## Seminar program for Spring 2021

We are pleased to resume our online seminar program. As usual, we meet on Thursdays at 3.00pm EST unless otherwise noted.

The following is our current schedule, and more talks will be announced soon.

Feb 4th: No seminar due to the one-day workshop ‘Hyperbolic Day Online‘ organized by Andrey Gogolev (Ohio State) and Rafael Potrie (Universidad de la Republica)

Feb 11th: Sebastian Donoso (University of Chile)

Feb 18th: Daniel Glasscock (UMass Lowell)

Feb 25th: Florian Richter (Northwestern)

Mar 04th: Claire Merriman (The OSU)

Mar 11th: Dominik Kwietniak (Jagiellonian University in Krakow)

Mar 18th: Donald Robertson (University of Manchester)

Mar 25th: Mariusz Lemańczyk (Nicolaus Copernicus University)

Apr 1st: Break

April 8th: Jonathan DeWitt (The University of Chicago)

Apr 15th: Joel Moreira (University of Warwick)

Apr 22nd: Steve Cantrell (The University of Chicago)

Apr 29th: Dmitry Kleinbock (Brandeis University)

## New Ohio State Online Ergodic Theory Seminar

UPDATE: We will continue our program in Spring 2021. However, we are taking a brief Winter hiatus. We expect to resume in February.

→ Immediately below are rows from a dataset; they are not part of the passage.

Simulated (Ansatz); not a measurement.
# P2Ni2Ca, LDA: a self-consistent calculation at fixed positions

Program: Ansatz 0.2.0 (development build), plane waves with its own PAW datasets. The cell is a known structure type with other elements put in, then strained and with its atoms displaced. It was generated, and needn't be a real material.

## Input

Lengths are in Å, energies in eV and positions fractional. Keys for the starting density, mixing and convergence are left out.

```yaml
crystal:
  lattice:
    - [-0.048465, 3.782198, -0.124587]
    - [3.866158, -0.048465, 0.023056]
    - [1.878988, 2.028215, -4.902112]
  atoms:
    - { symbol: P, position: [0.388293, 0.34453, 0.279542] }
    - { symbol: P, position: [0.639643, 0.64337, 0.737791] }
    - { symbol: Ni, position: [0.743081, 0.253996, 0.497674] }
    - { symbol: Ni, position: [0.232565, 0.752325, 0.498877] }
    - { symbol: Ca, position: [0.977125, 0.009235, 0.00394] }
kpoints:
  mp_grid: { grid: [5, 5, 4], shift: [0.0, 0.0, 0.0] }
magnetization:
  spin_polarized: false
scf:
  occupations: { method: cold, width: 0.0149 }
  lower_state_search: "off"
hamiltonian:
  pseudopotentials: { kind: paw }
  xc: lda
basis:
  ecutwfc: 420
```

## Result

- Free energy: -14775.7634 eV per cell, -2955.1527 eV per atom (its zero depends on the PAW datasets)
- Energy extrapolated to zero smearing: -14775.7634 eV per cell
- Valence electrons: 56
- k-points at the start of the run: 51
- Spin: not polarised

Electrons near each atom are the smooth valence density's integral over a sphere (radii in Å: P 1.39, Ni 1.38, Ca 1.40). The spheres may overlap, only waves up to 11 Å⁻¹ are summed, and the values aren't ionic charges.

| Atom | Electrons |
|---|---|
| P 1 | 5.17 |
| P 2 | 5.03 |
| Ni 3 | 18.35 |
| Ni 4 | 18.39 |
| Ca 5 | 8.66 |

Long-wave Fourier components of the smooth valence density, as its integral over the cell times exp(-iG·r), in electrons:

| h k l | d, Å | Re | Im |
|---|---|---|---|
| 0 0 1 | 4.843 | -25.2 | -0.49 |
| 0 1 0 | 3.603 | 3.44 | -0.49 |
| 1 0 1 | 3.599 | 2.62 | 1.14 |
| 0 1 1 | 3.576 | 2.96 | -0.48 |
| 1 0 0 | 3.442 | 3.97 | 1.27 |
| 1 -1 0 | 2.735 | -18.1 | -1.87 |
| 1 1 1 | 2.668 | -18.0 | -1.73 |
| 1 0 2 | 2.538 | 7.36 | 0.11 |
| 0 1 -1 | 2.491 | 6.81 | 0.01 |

We are pleased to announce that we will be running an online seminar program in Fall 2020. The seminar will take place in our usual time slot unless otherwise noted – Thursdays 3.00pm (EST). Some seminars are scheduled at an alternate time of Friday 12.40pm (EST).

Our current schedule for the semester follows:

Sept 17: Lien-Yung “Nyima” Kao (George Washington University)

Oct 2 (Friday, 1pm EST): Tushar Das (University of Wisconsin)

Oct 9 (Friday, 12.40pm EST): Mark Demers (Fairfield University)

Oct 16 (Friday, 12.40pm EST): Tianyu Wang (Ohio State)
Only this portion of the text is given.